First of all, sorry for missing the “watch this version of the play” addition for this weekend. I was… indisposed. Coriolanus really only has one easily available version, and that is the 2011 version with Ralph Fiennes, Gerard Butler, and Vanessa Redgrave. If you can track it down, Tom Hiddleston’s version of Coriolanus is remarkable, but that’s going to involve… internet detecting. Go forth.
Anyway. On to this week and… *fanfare*… JULIUS CAESAR.
Julius Caesar is not really my favorite play. For that, I have to admit I’m something of a Hamlet fangirl, with Much Ado About Nothing as my favorite comedy and Henry V as my favorite of the histories. But, Julius Caesar occupies a very, very special place in my heart and always–always–will.
It’s the play that got me into Shakespeare. It is also the play that got me into Roman History. And, in a way, they fed into one another. A latent love for both led me to this play, which set off a life-long love bordering on obsession. If not for my very real love of having primary sources at my fingertips, I would certainly have devoted my life to the oh-so-problematic men and women who have captured my heart. Men named Scipio and Agrippa, women named Agrippina and Fulvia, Vestal Virgins and Centurions and… *sigh*
I love Rome.
But back before the passionate love of both the Bard and SPQR, I was just a little girl who loved stories. I can’t even begin to remember the first time I heard Shakespeare quoted or a Roman mentioned. Maybe it was myth–my mother loves Greek myths and, conveniently, so did the Romans–or maybe it was seeing ruins when I was two on a family visit to Turkey (my imagination has always tended to adore old things). I couldn’t tell you. But both Rome and Shakespeare were living in my head from a very young age, latent obsessions just waiting for… something to set them to growing.
Enter: Friends, Romans, Countrymen…
Yeah. That single speech. But, you know, what a speech. What a skillful manipulation, a Masterclass in politics and rhetoric and, of course, writing. Mark Antony is… glorious in that moment. And when I read it, I fell in love. With Antony (which persists to this day, despite a greater understanding of the historical figure). With Rome in general. And with the man who wrote the speech to begin with: William Shakespeare.
I don’t think I fully understood what I was reading at the time. I can’t even fully remember if I read the whole speech at once or if it was a vague series of clips that somehow coalesced into a weird… blob of adoration. But I know it was the speech. I know because I was fifteen before I read the whole play all at once (weird, I know, but it happens). Friends, Romans, Countrymen… Lend me your ears…
It’s so marvelous. Sublime, even.
That speech turned a general awareness and admiration of Shakespeare into a real love (which made me so very popular at school…). I picked up the sonnets. I learned the famous speeches. I (tried unsuccessfully) to enjoy movie versions of the plays (I was still young, and I think maybe Branagh wasn’t the easiest start). Wishbone was still much more my speed, if you want to know about how old I was when this was going on. And I started reading the Dear America books, as well as the royal princess spin-offs (the Cleopatra one left me a bit twitterpated, I tell you), which spawned not into a huge love of historical fiction (I do dabble, though) but of history. And that love, that historical crush, on Mark Antony–spawned by the speech, remember–turned into a voracious love of all things Rome.
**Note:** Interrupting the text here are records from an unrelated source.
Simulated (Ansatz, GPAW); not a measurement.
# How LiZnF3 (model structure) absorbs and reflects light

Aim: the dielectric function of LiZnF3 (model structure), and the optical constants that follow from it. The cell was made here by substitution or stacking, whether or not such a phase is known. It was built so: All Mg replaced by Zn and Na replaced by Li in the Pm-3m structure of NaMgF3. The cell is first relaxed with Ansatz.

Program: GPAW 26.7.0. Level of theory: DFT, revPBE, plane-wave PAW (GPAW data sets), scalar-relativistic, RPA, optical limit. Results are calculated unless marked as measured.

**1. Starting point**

I even took Latin in high school instead of something really useful, like Spanish. I live in South Florida, and I do not speak Spanish. Because I took Latin. Which I also do not speak.
I guess I don’t really have anything to say that this whole thing leads to. Just that this one speech in this one play led to such an important part of my life. An important part of me. And next month, when A and I go to Stratford, I will finally–finally–get to see it live. With a lady as Antony, too, so no weird transference of historical crush to actor is in danger of happening. Trust me, it’s happened before. I, like everyone else I know, watched Rome when it came out.
Anyway. This is it for me today. I’ll be back on Friday to pair the play.